Manasha B. Holocaust testimony (HVT-2757) interviewed by Arthur Peskoe and Rochelle Karp
- Ventnor, N.J. : Federation of Jewish Agencies of Atlantic County/Stockton State College, Oral History Project, 1994
- Interview Date
- May 5, 1994.
- 2 copies: 3/4 in. dub; and 1/2 in. VHS with time coding.
- Cite As
- Manasha B. Holocaust Testimony (HVT-2757). Fortunoff Video Archive for Holocaust Testimonies, Yale University Library.

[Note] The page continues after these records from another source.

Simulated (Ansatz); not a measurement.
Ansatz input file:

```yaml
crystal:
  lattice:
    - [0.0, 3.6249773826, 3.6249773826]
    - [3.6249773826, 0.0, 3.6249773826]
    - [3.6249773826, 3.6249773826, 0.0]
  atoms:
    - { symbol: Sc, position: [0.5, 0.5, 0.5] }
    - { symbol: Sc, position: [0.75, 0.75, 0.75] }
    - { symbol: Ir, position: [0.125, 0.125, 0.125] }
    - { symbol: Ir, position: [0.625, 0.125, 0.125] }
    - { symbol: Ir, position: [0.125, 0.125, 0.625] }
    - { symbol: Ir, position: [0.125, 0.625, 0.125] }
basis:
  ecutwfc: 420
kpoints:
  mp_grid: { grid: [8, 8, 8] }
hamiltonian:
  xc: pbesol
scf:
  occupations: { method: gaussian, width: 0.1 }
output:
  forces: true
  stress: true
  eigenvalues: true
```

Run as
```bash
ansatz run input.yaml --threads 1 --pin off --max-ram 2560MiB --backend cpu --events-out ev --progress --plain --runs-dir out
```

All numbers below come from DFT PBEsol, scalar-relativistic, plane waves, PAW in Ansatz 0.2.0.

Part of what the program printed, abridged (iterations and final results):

Videotape testimony of Manasha B., who was born in Ryki, Poland in 1917. He describes his family's prewar life; antisemitism beginning in 1937; German occupation; ghettoization; forced labor; sharing food and shelter with Jewish refugees from Warsaw; separation from his mother and sister when the ghetto was liquidated in May 1942; transfer with two brothers to Dęblin; building airfields; assistance from other inmates, Jewish police, and a doctor when he had typhus; deteriorating conditions after the Warsaw uprising in 1943; learning his two sisters were killed while working in a munitions factory; receiving a letter from his brother who had escaped; stealing guns and escaping with twenty-two other prisoners; hiding in a bunker in the woods; and moving to Lublin in 1944 after its liberation by Soviet troops. Mr. B. recounts opening a soup kitchen for Jewish survivors in Lublin; moving to Warsaw with his brother in 1945; marriage; fleeing to Berlin in January 1946; living in an UNRRA camp; his son's birth in 1947 in Munich; living in Bad Reichenhall; unsuccessful attempts to emigrate to the United States from Munich; moving to Feldafing in 1949; and emigration to the United States in January 1951.